Mitt Romney doesn’t need much of a convention bounce. But, it needs to be enough to put him ahead of Obama on September 10, the Monday after the Democrat’s Labor Day convention ends.
“‘A lot of people are giving him a second look’ at the convention, says Floyd Ciruli, a pollster in the swing state of Colorado, adding that Romney needs to take advantage ‘because all hell is going to break loose a week later.’ That’s when the Democratic convention opens in Charlotte.” (Susan Page, USA Today, 8-24-12)
Gallup reports that some increase in a presidential candidate’s position is expected after their party convention, but that the respective bounces can cancel each other out and the net increase often decays.

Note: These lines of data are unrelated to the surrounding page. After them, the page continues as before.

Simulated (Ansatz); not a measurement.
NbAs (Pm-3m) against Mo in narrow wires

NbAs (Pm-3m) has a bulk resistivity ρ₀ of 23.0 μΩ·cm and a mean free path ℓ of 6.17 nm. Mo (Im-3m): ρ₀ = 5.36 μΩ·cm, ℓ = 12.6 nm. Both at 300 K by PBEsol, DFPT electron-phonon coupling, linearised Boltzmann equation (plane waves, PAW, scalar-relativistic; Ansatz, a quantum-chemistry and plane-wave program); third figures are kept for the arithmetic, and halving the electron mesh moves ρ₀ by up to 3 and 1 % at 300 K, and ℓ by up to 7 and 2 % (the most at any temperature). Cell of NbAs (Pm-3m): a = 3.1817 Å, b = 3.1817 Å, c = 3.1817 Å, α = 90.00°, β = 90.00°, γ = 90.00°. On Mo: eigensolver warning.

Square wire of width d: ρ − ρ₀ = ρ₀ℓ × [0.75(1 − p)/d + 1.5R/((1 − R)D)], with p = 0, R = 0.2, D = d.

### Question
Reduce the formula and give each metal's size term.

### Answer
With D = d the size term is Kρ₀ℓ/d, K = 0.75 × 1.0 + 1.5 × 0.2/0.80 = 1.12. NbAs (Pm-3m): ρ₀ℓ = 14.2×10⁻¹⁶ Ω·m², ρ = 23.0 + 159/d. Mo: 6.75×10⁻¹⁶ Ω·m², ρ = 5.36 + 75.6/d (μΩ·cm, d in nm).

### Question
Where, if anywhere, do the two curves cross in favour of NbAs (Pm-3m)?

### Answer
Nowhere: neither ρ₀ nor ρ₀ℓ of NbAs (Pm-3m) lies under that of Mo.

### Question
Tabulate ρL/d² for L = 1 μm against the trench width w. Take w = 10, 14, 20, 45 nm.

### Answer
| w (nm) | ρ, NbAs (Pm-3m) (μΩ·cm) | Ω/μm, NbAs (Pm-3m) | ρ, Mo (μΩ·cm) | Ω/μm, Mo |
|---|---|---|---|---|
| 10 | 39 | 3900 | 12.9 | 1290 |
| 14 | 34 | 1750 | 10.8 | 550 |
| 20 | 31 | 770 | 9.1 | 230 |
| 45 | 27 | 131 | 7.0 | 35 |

Obama received a four-point bounce after this successful Democratic convention in 2008, but McCain exceeded it with six points after his Minnesota Convention and introduction of Sarah Palin. Needless to say, the bounce was short-term and collapsed under the weight of the Lehman Brothers bankruptcy on September 15 and Ms. Palin’s poor interview performances.
In the two most recent presidential re-elections, the ultimate winners – G.W. Bush in 2004 and Bill Clinton in 1996 – both beat their respective opponents’ convention bounces. John Kerry, in fact, lost ground after his convention (-1%) while Bush gained two points. Bill Clinton gained five points while Bob Dole gained three.
Given the continued closeness of this race, a good convention producing a bounce could be the difference. Romney probably has more room to move up, given he is less well-known than the President and has with some doubts to overcome, which Obama and his campaign have worked hard to raise.